The novel has been out of print for some time, indeed I tried to find a copy a couple of years ago and couldn’t. Thankfully Gollanz have seen fit to reprint it as part of their masterworks series.
So how, after 25 years, does the book hold up?
Remarkably well is the short answer. Apart from a couple of historical errors that have crept in with the relentless march of time, it’s a book that fans of Paolo Bacigalupi’s Ship Breaker series and Anna North’s America Pacifica would enjoy.
It’s a story within a story – the survivors of an a slow apocalypse looking back at the end of the Greenhouse culture.
We are introduced to an archeologist taking a playwright around the crumbling monoliths of the Greenhouse culture. Vast city towers that held 70,000 plus people each. These are the autumn people living in the age where the earth is rapidly cooling toward another ice age. The Archeologist has written a novel that makes a narrative from her discoveries and thus the reader is drawn into the tale of a group of pivotal personalities that see out the beginning of the downfall of our culture, the Greenhouse culture.
A didactic novel written in the mode of science fiction realism, in literary terms, its tone feels very similar to English works like Orwell’s Nineteen Eighty Four, its bleak forecast and representation of the poor reminded me a little of A Clockwork Orange. The Sea and Summer is undeniably Australian though and really should be on the reading list of every Australian science fiction writer.

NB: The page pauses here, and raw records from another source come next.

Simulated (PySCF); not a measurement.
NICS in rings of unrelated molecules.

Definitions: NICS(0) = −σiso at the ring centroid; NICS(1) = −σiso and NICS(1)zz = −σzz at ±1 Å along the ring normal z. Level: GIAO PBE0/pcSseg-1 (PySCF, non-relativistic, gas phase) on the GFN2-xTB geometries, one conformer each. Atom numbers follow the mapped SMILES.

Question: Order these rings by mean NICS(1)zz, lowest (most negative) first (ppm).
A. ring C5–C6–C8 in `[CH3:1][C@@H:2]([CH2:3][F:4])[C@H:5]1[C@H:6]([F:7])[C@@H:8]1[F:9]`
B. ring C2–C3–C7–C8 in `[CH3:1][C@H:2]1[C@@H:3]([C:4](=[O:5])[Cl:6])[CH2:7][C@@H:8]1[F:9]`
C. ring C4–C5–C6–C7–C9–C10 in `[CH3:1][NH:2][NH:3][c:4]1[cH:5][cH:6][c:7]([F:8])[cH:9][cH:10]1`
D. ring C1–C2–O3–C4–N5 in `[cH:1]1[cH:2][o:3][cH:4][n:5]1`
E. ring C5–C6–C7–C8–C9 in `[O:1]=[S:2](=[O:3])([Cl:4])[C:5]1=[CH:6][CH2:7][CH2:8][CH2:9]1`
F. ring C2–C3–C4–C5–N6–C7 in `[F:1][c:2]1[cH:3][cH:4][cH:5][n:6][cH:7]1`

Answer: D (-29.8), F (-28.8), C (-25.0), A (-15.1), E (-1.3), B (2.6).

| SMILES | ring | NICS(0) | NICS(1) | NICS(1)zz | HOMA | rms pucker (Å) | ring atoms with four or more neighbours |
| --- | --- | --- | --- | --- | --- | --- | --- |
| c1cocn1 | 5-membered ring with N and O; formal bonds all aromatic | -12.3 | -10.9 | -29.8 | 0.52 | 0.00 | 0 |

Turner does note in his afterword that:
Nobody can foretell the future.In a world of disparate aims, philosophies and physical conditions the possible permutations are endless; few guesses aimed beyond a decade from today are likely to be correct, even by accident.The comment above me made me smile because I think Turner got a lot right in The Sea and Summer, maybe it was pure luck, maybe it was a well rounded knowledge of trends or just an understanding of human nature, but his 2040’s has the rich with large flat screen entertainment terminals that sound a lot like the Smart TV’s that you can buy now (if you happen to be lucky enough to live where you can get suitable internet service). The broadening gap between the rich and the poor (or Sweet and Swill as they are termed in the book) is happening. Even the conspiracy at the heart of the novel was apparently voiced by one of Australia’s richest business women yesterday.
The books central message, observation, warning on climate change goes largely ignored today. Our next likely Prime Minister for example seems confused by the reality of the situation. The Sea and Summer is not depressing though, realistic in its observation of humans and the disasters we can bring upon ourselves, but also hopeful.
The Sea and Summer won the Arthur C Clark award in 1988 the second year the Award had run. Turner had earlier won the Miles Franklin for his mainstream work The Cupboard Under the Stairs. Some awarded books fade from our consciousness, some we can look back on and wonder what the voters and juries of yester year were smoking. Not so with The Sea and Summer, this book deserves its award nomination and deserves to be read. I’d recommend it as a school text if I didn’t think that forcing teens to read it might result in an aversion to it by virtue of it being a prescribed text.
This book was provided by the publisher.